Import, Clean and Update Data from the New Zealand Freshwater Fish Database • nzffdr

The purpose of this package is to allow for direct access to the NZ Freshwater Fish Database (NZFFD) from R and additional functions for cleaning imported data and adding missing data.

Specifically, the seven core functions are:

nzffdr_import() - import NZFFD data into R.
nzffdr_clean() - clean up a bunch of small inconsistencies in the imported NZFFD data.
nzffdr_add_dates() - add separate year, month and day columns to NZFFD data.
nzffdr_taxon_threat() - add extra taxonomic and NZ Threat Classification System (NZTCS) data to NZFFD data (12 new columns). Lots more detail added compared to nzffdr v 1.0.0.
nzffdr_widen_habitat() - transform non-tidy format habitat columns to tidy wide format.
nzffdr_razzle_dazzle() - wrapper for all of the above functions to quickly download and tidy NZFFD data in one go.
nzffdr_ind_lengths() - transform non-tidy format individual fish length measures into tidy long format.
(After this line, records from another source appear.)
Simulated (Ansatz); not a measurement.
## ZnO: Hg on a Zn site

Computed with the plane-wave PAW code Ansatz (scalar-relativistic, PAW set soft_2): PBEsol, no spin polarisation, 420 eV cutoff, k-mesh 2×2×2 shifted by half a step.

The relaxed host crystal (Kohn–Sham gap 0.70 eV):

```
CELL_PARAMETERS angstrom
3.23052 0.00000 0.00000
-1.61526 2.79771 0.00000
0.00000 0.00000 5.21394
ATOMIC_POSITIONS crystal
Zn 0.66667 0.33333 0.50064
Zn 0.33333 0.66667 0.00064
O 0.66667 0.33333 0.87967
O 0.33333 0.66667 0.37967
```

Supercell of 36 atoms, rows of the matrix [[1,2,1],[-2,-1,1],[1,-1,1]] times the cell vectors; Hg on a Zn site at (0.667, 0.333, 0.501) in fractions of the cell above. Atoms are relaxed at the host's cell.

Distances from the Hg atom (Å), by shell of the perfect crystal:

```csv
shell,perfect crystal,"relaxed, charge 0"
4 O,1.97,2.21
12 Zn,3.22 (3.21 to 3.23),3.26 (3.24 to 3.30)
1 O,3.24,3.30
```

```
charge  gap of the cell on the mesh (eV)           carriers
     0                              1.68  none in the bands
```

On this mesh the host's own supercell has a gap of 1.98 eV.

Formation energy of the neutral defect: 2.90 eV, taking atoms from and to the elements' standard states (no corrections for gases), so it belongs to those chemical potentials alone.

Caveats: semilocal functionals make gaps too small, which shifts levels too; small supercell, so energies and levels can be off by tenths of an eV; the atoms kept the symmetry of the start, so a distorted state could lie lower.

See below for a detailed overview.

Installation

Install from CRAN

install.packages("nzffdr")

Or to install the latest development version:

devtools::install_github("flee598/nzffdr")

Built-in datasets

There are two built-in datasets, these are:

nzffdr_data a subset of 200 rows from the NZFFD, used for examples, tutorials etc.
nzffdr_nzmap a simple features map of New Zealand. A simplified version of the 1:150k NZ map outline available from Land Information New Zealand.

Getting data

As of Novemeber 2022 there are issues with the NIWA portal (see notes in changelog), it is best to download the entire NZFFD database (e.g. use import() with all args empty, although you can set download_format) and then filter as needed in R.

We have tried to make the search terms match those you would use directly on the NIWA site. For example leaving a search field blank will return all records. nzffdr_import() has nine search arguments:

institution the organisation that submitted the records.
catchment_num this refers to the Catchment No., a 6 digit number unique to the reach of interest. You can search using the individual number (e.g. catchment = "702.500"), or for all rivers in a catchment you can use the wildcard search term (e.g. catchment = "702%"), or don’t set the arg if you want all catchments in NZ.
catchment_name search for a catchment by name e.g. (catchment_name = "Waimakariri R").
waterBody search for a water body by name. (e.g. waterBody = "Otukaikino Stream tributary").
fish_method search by fishing method used. If you want to search for a specific fishing method use the function nzffdr_get_table("fish_method") to see a list of all possible search terms, (e.g. if you only wanted fish caught by lures use fish_meth = "Angling - Lure").
taxon search for a particular species. If you want to search for a specific species use the function nzffdr_get_table("taxon") to see a list of all possible search terms. You can search using either common or scientific names and can search for multiple species at once. e.g. to search for Black mudfish use species = "Black mudfish" or species = "Neochanna diversus" and to search for Black mudfish and Bluegill bully use species = c("Black mudfish", "Bluegill bully") etc.
starts start search date. Don’t set the arg if you want all records in the database.
ends end search date. Don’t set the arg if you want all records in the database.
download_format can be either all or essential depending on how many columns of data you want.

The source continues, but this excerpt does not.